Canadian filmmaker John Greyson has released this short video supporting the Palestinian call on actor Morgan Freeman and Canadian broadcaster and musician Jian Ghomeshi to cancel their participation in a 6 May event hosted by the Canadian Friends of Hebrew University.
The fundraiser, a “Celebration of Excellence” at the Toronto Center for the Arts, honoring Freeman, appears to be another effort by an Israeli institution to use high-profile celebrities to attract audiences while deflecting criticism of Israel’s human rights record.
Freeman is a symbolic catch given that he played Nelson Mandela in the movie Invictus.
In November, legendary musician Stevie Wonder made headlines by pulling out of a Los Angeles fundraiser for “Friends of the IDF,” a group that raises money for the Israeli army.
PACBI, the Palestinian Campaign for the Academic and Cultural Boycott of Israel, issued an appeal to Freeman explaining why supporting an event for Hebrew University is no better than one raising funds for the Israeli army of occupation. The statement calls on Freeman to refuse an award “tarnished with apartheid and colonialism.” Here’s an excerpt:
The intention of the award is to honor your work in ‘combating racism and promoting knowledge and education worldwide.’ Given that Israel practices forms of racism through its system of colonialism, occupation and apartheid, and violates the rights of Palestinians to education and life, it is cynical, and nothing short of a dishonor to your lifelong achievements to be accepting an award from a group that is in deep support of an Israeli University complicit in Israel’s systematic violations of human rights and international law.

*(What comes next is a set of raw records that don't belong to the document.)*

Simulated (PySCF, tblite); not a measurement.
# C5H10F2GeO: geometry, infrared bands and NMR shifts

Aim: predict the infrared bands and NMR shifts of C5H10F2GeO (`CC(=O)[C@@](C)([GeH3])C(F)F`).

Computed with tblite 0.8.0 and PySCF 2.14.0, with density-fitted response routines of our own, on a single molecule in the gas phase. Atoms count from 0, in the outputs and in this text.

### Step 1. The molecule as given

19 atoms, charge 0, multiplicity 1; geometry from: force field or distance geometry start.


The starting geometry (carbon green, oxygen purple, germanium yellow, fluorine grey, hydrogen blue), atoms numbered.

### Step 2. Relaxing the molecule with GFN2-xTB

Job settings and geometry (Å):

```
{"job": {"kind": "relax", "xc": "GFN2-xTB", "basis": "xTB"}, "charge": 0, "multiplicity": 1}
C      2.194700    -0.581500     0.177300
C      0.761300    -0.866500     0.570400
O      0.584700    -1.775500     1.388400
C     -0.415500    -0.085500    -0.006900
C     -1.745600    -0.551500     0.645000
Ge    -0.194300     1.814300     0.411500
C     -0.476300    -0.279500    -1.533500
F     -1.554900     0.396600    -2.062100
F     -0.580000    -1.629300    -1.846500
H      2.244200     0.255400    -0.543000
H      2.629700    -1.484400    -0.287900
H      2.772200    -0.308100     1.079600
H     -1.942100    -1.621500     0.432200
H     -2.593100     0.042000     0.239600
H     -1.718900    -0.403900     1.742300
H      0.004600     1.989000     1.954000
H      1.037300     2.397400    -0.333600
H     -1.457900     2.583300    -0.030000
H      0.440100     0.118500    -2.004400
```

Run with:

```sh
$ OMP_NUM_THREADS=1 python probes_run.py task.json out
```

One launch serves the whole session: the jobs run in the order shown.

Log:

The Hebrew University is specifically implicated in serious violations in a number of ways. The University illegally acquired a significant portion of the land on which its Mount Scopus campus and dormitories are built. On 1 September 1968, about one year after Israel’s military occupation of Gaza and the West Bank, the Israeli authorities confiscated 3345 dunums of Palestinian land. Part of this land was then used to build the Mount Scopus campus of Hebrew University.
It’s also disappointing to see Jian Ghomeshi, who hosts the excellent CBC arts and culture program Q, hosting the event and appearing in this video promoting it. Ghomeshi is smart enough to know better. He’s also smart enough to understand that he can’t just ignore the Palestinian appeal and claim he’s being apolitical. By participating in this event he’s already taken a political stance, and a really bad one at that. Ignoring the appeal from Palestinians living under an Israeli occupation in which Hebrew University is complicit will only confirm Ghomeshi’s stance.
Update, 29 April: Jian Ghomeshi listen to your own words on Idle No More!
It would be particularly unfortunate should Ghomeshi be unwilling to heed the call of Palestinians given his high-profile support for the Canadian First Nations’ Idle No More movement. In a radio essay last year, Ghomeshi urged Canadians to listen to the demands of Canada’s indigenous people who for so many years have seen their land rights, often enshrined in treaties, trampled and violated.
Idle No More is a way of reframing the debate, especially of young people taking initiative and taking action and making their voices heard, to affect change in our country, to get the notice of those in power, to send them a message… It is the way we should want our democracy.
This is exactly what the Palestinian-led boycott, divestment and sanctions (BDS) movement is too – a way of reframing the debate and taking back the struggle for human rights from the stultifying language of a failed and deceptive “peace process” that has only seen more Palestinian land and rights taken away while Israel enjoys total support and impunity from governments like Canada’s.
“We deride the apathy that can exist in this country. Well this is a movement of young people and First Nations saying clearly that they will be Idle No More,” Ghomeshi added. “We might want to give them the attention they deserve…”
Ghomeshi also highlighted the six-week hunger strike last year of Chief Theresa Spence of the Attawapiskat First Nation, which she ended in January when Canadian Prime Minister Stephen Harper agreed to meet her.
In his essay, Ghomeshi had publicly told Harper, “Dear Prime Minister, this is a meeting you should really attend.”
Now Palestinians are saying to Ghomeshi – and Morgan Freeman – that the 6 May fundraiser for Israel is one meeting you should really not attend.